This is where the difference between GDP growth and growth in prosperity is clearest. On paper, higher rents, construction activity, accommodation, social services and public spending on integration can all be recorded as economic activity. In the national accounts, migration therefore again helps the economy grow.
For the ordinary resident, however, the same process means that less of the paycheck remains after rent has been paid. What macroeconomic statistics record as a higher volume of transactions is experienced by households as a fall in disposable income.

European data show why this pressure is so sensitive. In 2023, the EU had net migration of almost 3 million people and in 2024 issued 3.5 million first residence permits to non-EU citizens. This is not a marginal increase that can be absorbed without cost, especially when it is concentrated in regions with the largest labor supply, precisely where housing is already most expensive and construction is slowest.
Who Pays for Population Growth?
Housing is therefore perhaps the most concrete externality of migration. In the case of wages, there may be long debates about average effects, substitution and the complementarity of workers. With housing, the mechanism is simpler: the number of people can grow quickly, while the number of homes grows slowly.

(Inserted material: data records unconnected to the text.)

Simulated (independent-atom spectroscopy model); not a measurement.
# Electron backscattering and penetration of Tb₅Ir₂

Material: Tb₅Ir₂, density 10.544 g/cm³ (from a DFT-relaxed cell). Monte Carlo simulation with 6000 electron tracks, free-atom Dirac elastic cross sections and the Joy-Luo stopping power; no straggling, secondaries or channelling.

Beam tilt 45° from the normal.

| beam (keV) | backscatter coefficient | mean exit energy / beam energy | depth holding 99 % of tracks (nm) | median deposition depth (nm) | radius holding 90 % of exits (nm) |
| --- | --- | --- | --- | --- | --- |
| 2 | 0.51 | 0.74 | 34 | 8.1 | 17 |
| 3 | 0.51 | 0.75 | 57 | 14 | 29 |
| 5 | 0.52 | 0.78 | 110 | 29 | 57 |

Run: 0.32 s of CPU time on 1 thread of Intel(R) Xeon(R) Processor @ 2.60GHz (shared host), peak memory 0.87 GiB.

If a city adds people faster than it adds new housing and public services, the results are not abstract cultural enrichment or net welfare gains. They are higher rents, longer commutes and more pressure on schools, health care and welfare systems.
This is another reason why the GDP argument fails. The national economy may be getting bigger, but the urban middle class may simultaneously be sinking into a lower standard of living. Rising housing prices increase the value of assets held by property owners, developers and investors.
But they take away living space from renters, young families and low-wage workers. In the housing market, migration once again reveals its distributive nature. Some reap the benefits of population growth. Others pay the price. And it is clear which group has an interest in maintaining a positive narrative about migration.
Migration is therefore not a miraculous engine of prosperity, but a distributional shock. It increases the nominal size of the economy while distributing costs and benefits very unequally. The real economic balance of European migration lies in the gap between GDP growth and rising living standards.